Davao City is the largest city in the Philippines by land area. Vast. Expansive. It is geographically blessed with space most cities would envy. And yet, traffic congestion persists. This is despite the opening of the billion-peso, 18-kilometer coastal road—a massive infrastructure investment meant to ease urban pressure.

/ Generated with AI

Meanwhile, in Cebu City and its neighboring local governments, congestion has long been a daily ordeal. Cebu is denser, narrower, and more compressed. If any city has an excuse for gridlock, it is Cebu.

But here is where the contrast becomes interesting: two southern cities, two traffic headaches, and two different responses.

When Green GSM, a fleet of 600 full EV taxicab units, attempted to enter the Cebu market, it was met with resistance and protests from traditional taxi operators. Questions were raised regarding whether regulations were complied with. There was legal friction. Yet, Green GSM managed to operate — at least temporarily — testing the waters of competition.

I told Rodgie Gonzales, the driver of the van we hired for our stay in Davao City, that the 600 units of Green GSM taxicabs in Cebu City should have operated in Davao City instead, because the area is so vast compared to Cebu. He told me that Green GSM is already in the city, but it was not allowed to operate until the operator could get the nod from Davao City officials.

Davao City’s position appears grounded in regulatory caution: protect existing franchise holders, maintain order and avoid destabilizing the transport sector. It is protection against competition.

Cebu’s posture, whether intentional or accidental, leaned toward experimentation: let the new player in, see what happens and let commuters decide. The difference is not merely procedural; it is philosophical.
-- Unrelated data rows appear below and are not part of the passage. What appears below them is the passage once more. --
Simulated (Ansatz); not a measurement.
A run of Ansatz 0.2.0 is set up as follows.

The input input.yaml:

The questions that now hang in the balance are: Should local governments shield incumbents from competition? Or should they prioritize commuter convenience and market responsiveness?

During my stay in Davao City, taxicabs were not easy to find. Booking apps were inconsistent and street-hailing was uncertain. For a city that spans 2,444 square kilometers, mobility should not feel scarce. Scarcity sends a message: supply is not matching demand. When supply is tight, restricting new entrants can exacerbate the problem.

Cebu, for all its traffic woes, has at least experimented with expanding options — from transport network vehicles to alternative taxi services. But Davao City perhaps chose stability. The question is: stability for whom?

Roads are not the whole answer. Both cities have built infrastructure; Cebu erected flyovers and widened roads, while Davao built a coastal highway. But more roads do not necessarily reduce cars; they often simply redistribute congestion. The deeper issue is mobility diversity — how many viable options a commuter has.

If taxicabs are scarce, buses limited and rail nonexistent, private vehicle ownership inevitably rises. And when private vehicles multiply, no coastal road is wide enough.

Opening the market to a new operator is not without risk, though. Regulatory frameworks must be clear, safety must be assured and fare structures must be transparent. But absolute restriction carries its own risk: stagnation. Cities that refuse to adapt to changing transport realities may find themselves perpetually catching up.

This is not about Green GSM alone. It is about how cities respond to pressure. Do they double down on the old model, or do they cautiously expand the ecosystem?

Cebu City opened the door, even if only provisionally. But Davao City keeps it closed. This simply suggests that the Green GSM operator could not do in Davao City what they have done in Cebu City, despite the objections of traditional taxi operators.

Which approach better serves the commuter stuck in traffic at 6 p.m., trying to get home or to an appointment? This is the question that policymakers must answer. Because in the end, urban governance is not about protecting systems; it is about moving people.